Look at any internet address right now and you’ll find just a handful of categories into which the owner falls: .com for commercial, .edu for education, .gov for government, .org for organization, and .mil for military.
That is set to start to change relatively soon as the governing body of internet domain names—The Internet Corporation for Assigned Names and Numbers, or ICANN—slowly considers hundreds of applications to establish many more such categories, called “generic top level domain names,” or TLDs for short.
One of these proposed TLDs is .bank, for which ABA is part of a group seeking approval and, more important, getting authority to restrict its use to chartered banks and with appropriate levels of authority.
At the end of August, ICANN announced that .bank, along with more than 1,700 other applications, had reached a major milestone by passing the initial phase of consideration. Now it proceeds to further consideration steps, which could take several months.
Doug Johnson, ABA’s vice president of risk management and the organization’s point person on this issue, says he expects the decision could come later this year or the beginning of next year.
Earlier this year, Johnson was part of a panel that discussed the issue during ABA’s summer meeting. Also on the panel were Jeff Plagge, ABA chairman-elect and president, CEO, Northwest Financial Corp., Ramses Martinez, director of threat response for Yahoo!, and Joel de la Garza, director of security for Box.com.

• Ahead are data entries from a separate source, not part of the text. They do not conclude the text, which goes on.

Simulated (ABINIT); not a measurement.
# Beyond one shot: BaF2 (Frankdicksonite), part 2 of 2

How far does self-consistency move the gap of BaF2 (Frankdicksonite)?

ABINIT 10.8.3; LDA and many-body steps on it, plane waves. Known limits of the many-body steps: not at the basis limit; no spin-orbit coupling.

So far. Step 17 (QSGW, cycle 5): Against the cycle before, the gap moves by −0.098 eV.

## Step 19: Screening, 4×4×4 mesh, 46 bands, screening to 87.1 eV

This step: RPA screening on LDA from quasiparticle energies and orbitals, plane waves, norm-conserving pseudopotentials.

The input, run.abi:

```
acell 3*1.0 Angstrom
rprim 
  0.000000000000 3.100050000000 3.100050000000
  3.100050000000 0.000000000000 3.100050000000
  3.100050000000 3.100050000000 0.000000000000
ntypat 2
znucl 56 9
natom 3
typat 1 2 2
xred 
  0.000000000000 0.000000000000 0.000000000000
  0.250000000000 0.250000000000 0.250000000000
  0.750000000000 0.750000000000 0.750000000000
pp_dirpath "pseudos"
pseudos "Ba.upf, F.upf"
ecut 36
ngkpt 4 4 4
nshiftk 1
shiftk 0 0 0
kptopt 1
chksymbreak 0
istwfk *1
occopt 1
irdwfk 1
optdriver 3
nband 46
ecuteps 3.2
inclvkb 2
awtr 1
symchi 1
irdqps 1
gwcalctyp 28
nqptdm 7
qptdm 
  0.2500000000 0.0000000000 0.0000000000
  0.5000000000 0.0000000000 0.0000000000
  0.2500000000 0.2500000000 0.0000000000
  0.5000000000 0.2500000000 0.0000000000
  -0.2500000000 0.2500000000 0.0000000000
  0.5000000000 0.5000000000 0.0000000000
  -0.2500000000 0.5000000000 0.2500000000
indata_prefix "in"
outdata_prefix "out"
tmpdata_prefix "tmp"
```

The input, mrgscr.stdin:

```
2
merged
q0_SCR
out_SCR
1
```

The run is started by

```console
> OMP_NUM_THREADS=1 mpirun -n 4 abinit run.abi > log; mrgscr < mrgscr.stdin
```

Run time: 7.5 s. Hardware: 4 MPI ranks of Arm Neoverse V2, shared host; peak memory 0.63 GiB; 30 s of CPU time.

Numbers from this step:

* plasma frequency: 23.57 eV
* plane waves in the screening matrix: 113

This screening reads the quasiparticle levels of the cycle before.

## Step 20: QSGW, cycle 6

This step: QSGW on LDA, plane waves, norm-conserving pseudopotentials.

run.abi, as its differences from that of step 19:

Briefly, they described a number of related issues with the pending TLD expansion and why it’s important for the banking industry to be actively involved:
- Potential customer confusion or abuse—It was pointed out that even if a bank wanted to keep its existing URL, say, for example, www. xyzbank. com, some other entity could come along with www. xyz. bank and, at best, confuse a customer or, at worst, attempt to get sensitive confidential information from the customer.
- Potential attempts to demand exorbitant fees to obtain a given .bank name—“From a banker’s standpoint, think about somebody else getting this and coming to you and saying, ‘By the way, if you want your .bank configuration, send us a check for $20,000’,” said Plagge.
- Potential fake domain names—ICANN is considering domains written in non-English letters, such as Cyrillic. Fraudsters could attempt to use, for example, .ваηκ, or something like it, in order to swindle bank customers.
- Other bank-like domain names—Entities have applied for .money and .loan, for example, which, again, could cause customer confusion.
- Unknown affects on mobile banking—“The one wild card in this will be mobile. As it becomes more prevalent, an app really doesn’t care what domain is behind it. What we all need to be thinking about as business folks is how much is this going to affect my mobile users, if at all?” said Martinez.
Johnson said ABA, the state bankers associations, and a coalition of other financial services organizations are working to sort out such challenges. While ICANN likely will make a final decision around the turn of the year, in 2014, bankers should expect to receive a lot of detailed information about the scope of the issue and what they can and should do to prepare.
One promising thing is there will be time to get ready. “From what we see right now, 2015 is going to be the big year where .bank will actually be operational,” Johnson said.
Added Plagge: “Start paying attention to what this is going to mean in your own organization and what you may do with it.”